I am very pleased to announce that the end-game for my Master’s Thesis is finally in sight; I know precisely what I am doing, I know precisely how to do it, I have finally developed a healthy relationship with my supervisor and God-Willing, I should have finished all of the work by the beginning of November. But as I close-in on the conclusion, it occurs to me that I have very little idea what I plan to do afterwards.
I’ve not yet decided whether or not I want to get a PhD; it does seem like a worthy goal at some point, but frankly I would like a chance to take a breather from all of my academic pursuits and perhaps even get a chance to make a little bit of money (something which has been in painfully short supply for me of late, but I shall refrain from complaining in the grounds that the overwhelming majority of people reading this are probably in similar–or worse–straits).

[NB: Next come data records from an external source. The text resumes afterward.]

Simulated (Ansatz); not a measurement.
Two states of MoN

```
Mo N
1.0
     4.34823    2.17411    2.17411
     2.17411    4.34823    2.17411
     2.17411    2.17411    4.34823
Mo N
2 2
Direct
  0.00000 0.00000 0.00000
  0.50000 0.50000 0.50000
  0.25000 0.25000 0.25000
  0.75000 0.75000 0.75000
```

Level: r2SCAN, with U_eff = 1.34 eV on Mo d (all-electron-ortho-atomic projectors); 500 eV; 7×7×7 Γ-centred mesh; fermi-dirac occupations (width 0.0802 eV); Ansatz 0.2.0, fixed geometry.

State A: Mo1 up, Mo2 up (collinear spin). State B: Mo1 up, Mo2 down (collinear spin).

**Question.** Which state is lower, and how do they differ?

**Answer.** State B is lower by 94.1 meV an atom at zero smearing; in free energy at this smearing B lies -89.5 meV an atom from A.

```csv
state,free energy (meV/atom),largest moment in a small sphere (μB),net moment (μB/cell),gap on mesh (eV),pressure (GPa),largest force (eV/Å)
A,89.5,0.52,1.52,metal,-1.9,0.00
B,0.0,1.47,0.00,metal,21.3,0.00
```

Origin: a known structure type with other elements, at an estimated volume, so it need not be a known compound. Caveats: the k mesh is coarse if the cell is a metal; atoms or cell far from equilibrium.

You see, ever since I left high school, I have devoted myself so thoroughly to my studies that I have scarcely had a break from them in seven years. I have been working as a researcher on various different projects more or less constantly since 2009 (and sporadically since 2007); I’ve been making money on the side as a tutor since 2007; I have been TAing various courses since I got out of first year.* When it comes to finding jobs in the “real world,” I have absolutely no experience at all beyond submitting applications for teenage-style unskilled labour positions. So while I realize that, in principle, there are probably quite a few decently-paying positions for someone of my particular skillset**, I actually have disturbingly little idea how to go about looking for them. And, as I will need to do so soon, the prospect of figuring this out strikes me as more than a little daunting.
*I got my BSc at an exclusively undergraduate university, which apparently suffered a shortage of people wanting to mark math tests. Suffice it so say, I know first-year calculus really, really well at this point.
**My grandpa points-out that when I phrase it this way, it makes me sound like a prostitute.